One of Thailand’s most feared ghosts, Krasue was a lady who was promised to a Siamese nobleman yet loved a soldier of low rank. After being caught with her lover, she was sentenced to death by burning. A sorceress attempted to cast a protection spell, but its effects came on too late, leaving only her intestines, viscera and head unscathed. Today, it’s thought that her ghostly remains roam the night in search of food, be it blood, flesh or faeces, and many people claim to have seen her in the night.
Thailand has its fair share of spooky stories, and perhaps none is more terrifying than that of Mae Nak. Nak was pregnant and very much in love when her husband was conscripted to fight in a war. During his absence, both Nak and her baby died in childbirth.

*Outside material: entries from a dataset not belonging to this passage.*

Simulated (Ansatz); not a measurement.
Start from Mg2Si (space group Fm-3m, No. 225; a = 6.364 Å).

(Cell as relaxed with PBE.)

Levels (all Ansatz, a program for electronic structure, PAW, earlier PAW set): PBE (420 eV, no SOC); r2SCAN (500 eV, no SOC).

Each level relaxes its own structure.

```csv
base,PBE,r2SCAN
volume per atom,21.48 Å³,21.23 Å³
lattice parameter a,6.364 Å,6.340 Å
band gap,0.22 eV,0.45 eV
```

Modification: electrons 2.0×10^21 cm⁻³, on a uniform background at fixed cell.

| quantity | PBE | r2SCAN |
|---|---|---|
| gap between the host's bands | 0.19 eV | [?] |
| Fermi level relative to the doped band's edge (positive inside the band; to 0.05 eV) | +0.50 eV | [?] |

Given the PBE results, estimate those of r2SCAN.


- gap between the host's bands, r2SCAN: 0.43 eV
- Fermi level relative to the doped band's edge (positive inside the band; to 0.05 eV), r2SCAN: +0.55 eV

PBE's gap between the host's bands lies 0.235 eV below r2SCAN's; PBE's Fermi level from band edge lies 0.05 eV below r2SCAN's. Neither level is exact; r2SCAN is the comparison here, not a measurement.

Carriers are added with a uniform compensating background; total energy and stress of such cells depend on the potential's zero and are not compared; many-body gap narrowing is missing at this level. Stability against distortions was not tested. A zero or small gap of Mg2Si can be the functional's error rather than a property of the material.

The husband returned from the war, however, to find both his wife and child waiting for him at home. Villagers were killed by Nak before they could warn the husband, and he later only found out when he saw her stretch out her bony arms to the floor to pick up a lime. He fled, hiding firstly in a plant that ghosts are afraid of, and secondly to the temple, where ghosts can’t enter.
Mae Nak was eventually exorcised twice; firstly into a jar, and secondly into the waistband of a monk. To this day, it’s said that the Thai royal family are the ones in possession of the waistband that contains her spirit.
One of the most revered and respected monks in Thai history, Phra Luang Phor Tuad first caught national attention as a child when a snake constricted him, yet it didn’t bite; instead, it gave him a pearl from its mouth and left. After becoming ordained as a monk, he left for Ayutthaya by boat, which was then caught in a huge storm. Fearing that the monk was the cause, the others on the boat considered throwing him overboard, until he performed two miracles — calming the seas and turning the water around the boat into drinking water. He later cemented his fame by solving a puzzle that nobody else could.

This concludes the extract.